CQ TODAY PRINT EDITION – LEGAL AFFAIRS
May 13, 2009 – 1:34 p.m.
By Seth Stern, CQ Staff
Senate Republican leaders emerged from a meeting with President Obama Wednesday and immediately began laying the groundwork for opposing Democratic efforts to get a Supreme Court nominee confirmed before the August recess.
Speaking to reporters after the meeting, Minority Leader Mitch McConnell of Kentucky said the average length of time between the announcement of a nominee and a confirmation hearing in the Senate Judiciary Committee is 60 days, and he would like to see that precedent followed when Obama selects a nominee to replace Associate Justice David H. Souter .
Jeff Sessions of Alabama, the Judiciary Committee’s ranking Republican, said he opposed operating under a false sense of urgency, saying “there’s plenty of time” to get Souter’s successor in place before the court’s new term begins in October.
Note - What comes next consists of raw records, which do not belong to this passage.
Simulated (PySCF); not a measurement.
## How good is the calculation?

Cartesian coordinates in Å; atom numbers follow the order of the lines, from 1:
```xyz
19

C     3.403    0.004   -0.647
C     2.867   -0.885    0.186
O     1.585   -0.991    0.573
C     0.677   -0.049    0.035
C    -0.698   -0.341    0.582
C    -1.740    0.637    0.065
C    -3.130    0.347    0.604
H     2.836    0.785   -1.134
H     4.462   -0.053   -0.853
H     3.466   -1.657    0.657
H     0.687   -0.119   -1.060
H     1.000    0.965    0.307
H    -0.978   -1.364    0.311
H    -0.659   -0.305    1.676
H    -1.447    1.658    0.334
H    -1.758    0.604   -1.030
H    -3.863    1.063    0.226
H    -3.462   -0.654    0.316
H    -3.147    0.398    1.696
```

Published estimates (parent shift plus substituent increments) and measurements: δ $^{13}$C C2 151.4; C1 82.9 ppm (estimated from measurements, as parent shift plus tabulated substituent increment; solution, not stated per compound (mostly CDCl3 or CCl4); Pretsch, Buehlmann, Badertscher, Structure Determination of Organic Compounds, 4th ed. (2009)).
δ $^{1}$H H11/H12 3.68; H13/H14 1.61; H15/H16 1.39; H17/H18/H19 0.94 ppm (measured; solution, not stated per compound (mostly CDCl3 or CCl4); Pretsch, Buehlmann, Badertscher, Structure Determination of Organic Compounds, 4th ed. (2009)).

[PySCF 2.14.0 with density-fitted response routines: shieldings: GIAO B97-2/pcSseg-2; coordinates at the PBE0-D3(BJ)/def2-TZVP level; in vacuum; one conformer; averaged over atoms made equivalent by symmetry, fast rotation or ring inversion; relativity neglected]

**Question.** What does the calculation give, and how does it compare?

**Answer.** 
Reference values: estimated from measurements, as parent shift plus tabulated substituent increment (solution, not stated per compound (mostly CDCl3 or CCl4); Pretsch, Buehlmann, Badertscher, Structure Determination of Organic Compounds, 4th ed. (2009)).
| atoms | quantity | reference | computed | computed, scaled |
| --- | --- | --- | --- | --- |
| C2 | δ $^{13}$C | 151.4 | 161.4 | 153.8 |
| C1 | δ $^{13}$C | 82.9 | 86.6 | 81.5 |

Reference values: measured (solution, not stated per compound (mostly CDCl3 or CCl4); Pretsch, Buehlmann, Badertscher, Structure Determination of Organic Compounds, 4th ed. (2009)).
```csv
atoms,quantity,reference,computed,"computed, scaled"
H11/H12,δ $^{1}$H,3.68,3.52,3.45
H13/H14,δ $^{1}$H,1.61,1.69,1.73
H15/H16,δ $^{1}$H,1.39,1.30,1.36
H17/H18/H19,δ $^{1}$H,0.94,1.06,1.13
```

Majority Leader Harry Reid of Nevada said he hopes to move “as quickly as we can” but said he wanted “no arbitrary deadlines” such as a 60-day window.
Patrick J. Leahy , D-Vt., the Judiciary Committee chairman, added, “We’ll work out a decent schedule. Let’s get the nominee first.”
Conservatives would like to see the process delayed until after the summer recess, which begins Aug. 10 for the Senate.
“If Sen. Reid still has the votes for confirmation after the senators face their constituents in August, no one can complain that the process wasn’t fair,” Curt Levey, a leading conservative activist on judicial nominees, said Wednesday.
Democrats would prefer to avoid having a nominee left hanging during the monthlong recess.
If Obama announces his choice next week, it would be logistically possible for Leahy and Reid to schedule a confirmation hearing, a committee vote and a floor vote before Aug. 10 and still meet the 60-day window. But if Obama waits much longer, such a limit would make it difficult to confirm a nominee before the August recess.
Senators said Obama did not give them a date when a nominee might be announced. “He indicated it wasn’t imminent,” Sessions said.
Asked when he expected an announcement, Reid said only, “Soon.”